Ulysses for Mac (and iPad), Reviewed (2/2)
I enjoy my writing medium more than ever before, now that I’m writing daily in Ulysses.
I started to review the app here; now I conclude my review of Ulysses for Mac.
3. Getting Text Out of Ulysses
You need to know a little bit about Markdown to fully utilize Ulysses. This is from their help manual, which takes the form of a series of interactive Sheets in the app:
“Ulysses uses so-called minimal markup to define, not format or style, text passages. The full list of available definitions is accessible via
⌘9, and it should have you covered left to right. From headlines to lists, to images and footnotes, you simply assign meaning to text passages by entering some easy to remember shortcuts.”
(P.S. I just used that keyboard shortcut and drop-down menu to make the above a block quote… or I could have just typed in “>” before the quotation.)
It’s taken me a little time to learn Markdown (though there’s really not that much to it), but once you have, you can take advantage of Ulysses’s export options.
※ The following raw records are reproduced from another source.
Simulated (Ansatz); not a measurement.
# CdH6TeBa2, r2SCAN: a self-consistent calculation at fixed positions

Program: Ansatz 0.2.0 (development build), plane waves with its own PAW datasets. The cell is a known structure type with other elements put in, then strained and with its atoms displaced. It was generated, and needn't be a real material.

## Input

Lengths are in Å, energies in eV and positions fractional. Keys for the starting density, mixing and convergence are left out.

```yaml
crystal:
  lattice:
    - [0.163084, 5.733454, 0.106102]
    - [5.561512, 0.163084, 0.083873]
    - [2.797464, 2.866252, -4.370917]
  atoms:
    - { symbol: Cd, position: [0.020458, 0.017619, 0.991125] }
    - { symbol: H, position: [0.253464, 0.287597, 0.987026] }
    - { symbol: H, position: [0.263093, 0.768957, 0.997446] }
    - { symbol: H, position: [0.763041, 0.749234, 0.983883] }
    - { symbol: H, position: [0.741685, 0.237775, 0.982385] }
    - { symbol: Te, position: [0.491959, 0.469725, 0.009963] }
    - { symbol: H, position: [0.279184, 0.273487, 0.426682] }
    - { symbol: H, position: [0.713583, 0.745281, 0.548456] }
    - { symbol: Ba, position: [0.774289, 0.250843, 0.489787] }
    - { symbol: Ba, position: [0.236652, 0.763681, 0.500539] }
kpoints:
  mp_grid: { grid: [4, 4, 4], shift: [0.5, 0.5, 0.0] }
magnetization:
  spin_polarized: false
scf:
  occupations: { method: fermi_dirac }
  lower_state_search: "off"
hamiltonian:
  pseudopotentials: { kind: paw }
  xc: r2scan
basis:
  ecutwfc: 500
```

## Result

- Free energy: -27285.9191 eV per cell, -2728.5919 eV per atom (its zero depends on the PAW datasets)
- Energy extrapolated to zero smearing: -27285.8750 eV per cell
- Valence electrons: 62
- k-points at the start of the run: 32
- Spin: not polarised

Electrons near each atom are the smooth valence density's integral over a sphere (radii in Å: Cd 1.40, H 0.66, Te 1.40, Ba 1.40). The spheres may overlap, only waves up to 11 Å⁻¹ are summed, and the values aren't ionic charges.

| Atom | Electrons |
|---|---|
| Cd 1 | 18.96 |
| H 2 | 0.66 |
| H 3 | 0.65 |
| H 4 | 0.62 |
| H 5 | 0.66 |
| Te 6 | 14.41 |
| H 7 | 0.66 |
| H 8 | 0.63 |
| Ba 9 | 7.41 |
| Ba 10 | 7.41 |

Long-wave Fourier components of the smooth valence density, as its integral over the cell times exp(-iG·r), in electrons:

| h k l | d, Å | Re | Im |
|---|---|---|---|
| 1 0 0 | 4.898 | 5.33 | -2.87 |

Again, from the help files:
“Now for the fun part: Ulysses can output your writing to a host of standard formats, such as Plain Text, RTF, HTML, ePub and even PDF. It does so by translating your plain text input based on the definition of the minimal markup. If your brain starts to hurt, here’s a simple example…”
Here’s why I could write this two-part blog post series in Ulysses (using Markdown), export it to html in WordPress, and then have you read it now as if nothing ever happened: Ulysses “will translate the emphasized passage to semantically correct
<em>, and the headline will be tagged with
The idea here is that once you know and use Markdown, you don’t really have to do much by way of thinking about formatting.
When you’re ready to export, you can click to bring up the window at right (or type the shortcut ⌘6):
From here you can preview, copy your text to clipboard, save it to a file, or open it with various apps. (I use Nisus Writer Pro to open my Ulysses sheet as a text file.) You can see your text as RTF, PDF, HTML, plain text, or even a nicely formatted ePub so you can publish your own ebook. Ulysses automatically converts your markup to its proper formatting in the finished product.
The Quick Export function is varied and rich enough, but it takes some fussing to get your text to look how you want it. (This fussing starts to defeat the purpose, in my opinion, of the supposed simplicity of using Markdown.) You can go to Preferences and add your own Styles, so can customize how your text exports, if you need more than just the default Styles Ulysses gives you.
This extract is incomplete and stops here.